Re: stored proc and inserting hundreds of thousands of rows

Поиск
Список
Период
Сортировка
От Samuel Gendler
Тема Re: stored proc and inserting hundreds of thousands of rows
Дата
Msg-id BANLkTi=ML2MbgEP-pRdAsHaCFp9s3w+DWA@mail.gmail.com
обсуждение исходный текст
Ответ на Re: stored proc and inserting hundreds of thousands of rows  (Jeff Janes <jeff.janes@gmail.com>)
Ответы Re: stored proc and inserting hundreds of thousands of rows
Список pgsql-performance


On Sat, Apr 30, 2011 at 5:12 PM, Jeff Janes <jeff.janes@gmail.com> wrote:


gist indices are designed to make this type of thing fast, by using
techniques to rule out most of those comparisons without actually
performing them.  I don't know enough about the
guts of either your distance function or the gist indexes to know if
you can do it this way, but if you can it would certainly be the way
to go.

It is definitely a good idea to consider a gist index for eliminating most of a large dataset, if applicable.  Do a little reading on the topic and, hopefully, it's applicability (or not) will become apparent.
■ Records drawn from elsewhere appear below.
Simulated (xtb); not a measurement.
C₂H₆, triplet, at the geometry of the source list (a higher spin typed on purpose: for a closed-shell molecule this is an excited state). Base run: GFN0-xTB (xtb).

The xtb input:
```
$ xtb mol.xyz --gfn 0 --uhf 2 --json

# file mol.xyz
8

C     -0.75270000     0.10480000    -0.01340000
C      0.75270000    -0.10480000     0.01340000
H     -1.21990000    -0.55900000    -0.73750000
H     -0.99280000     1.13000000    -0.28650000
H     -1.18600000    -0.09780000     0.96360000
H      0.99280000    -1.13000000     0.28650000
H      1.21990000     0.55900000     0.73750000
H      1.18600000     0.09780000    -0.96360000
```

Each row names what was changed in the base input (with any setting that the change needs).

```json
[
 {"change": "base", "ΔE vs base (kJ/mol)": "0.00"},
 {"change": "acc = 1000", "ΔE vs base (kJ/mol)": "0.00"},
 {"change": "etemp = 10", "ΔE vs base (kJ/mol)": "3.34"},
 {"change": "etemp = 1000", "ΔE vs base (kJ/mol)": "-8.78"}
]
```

However, as someone who has built a number of ad servers over the years, for several of the larger ad networks, the first thing I'd do is separate your ad serving from real-time interaction with your database, no matter what the underlying technology.  If you ad serving is dependent on your database, it means that hiccups in the database will have an impact on ad serving, which is rarely tolerable.  And god forbid you should need to take the db down for a period of maintenance. The reliability and performance required of most ad servers is often greater than what should reasonably be expected of a relational database, particularly if there are other processes accessing the database, as is the case with your system. The first rule of ad serving is that no outage of backend systems should ever be able to prevent or impact front end ad serving. Some kind of in-memory cache of doc/ad mappings which the ad server interacts with will serve you in good stead and will be much easier to scale horizontally than most relational db architectures lend themselves to.  If you have an ever increasing set of documents and ads, you'll inevitably wind up 'sharding' your dataset across multiple db hosts in order to maintain performance - which creates a number of maintenance complexities. Easier to maintain a single database and do analytics over a single data source, but insulate it from the real-time performance requirements of your ad serving. Even something as simple as a process that pushes the most recent doc/ad mappings into a memcache instance could be sufficient - and you can scale your memcache across as many hosts as is necessary to deliver the lookup latencies that you require no matter how large the dataset.  Similarly, if you are updating the database from the ad server with each ad served in order to record an impression or click, you'll be far better off logging those and then processing the logs in bulk on a periodic basis.  If subsequent impressions are dependent upon what has already been served historically, then use your memcache instance (or whatever structure you eventually choose to utilize) to handle those lookups.  This gives you the convenience and flexibility of a relational system with SQL for access, but without the constraints of the capabilities of a single host limiting real-time performance of the system as a whole.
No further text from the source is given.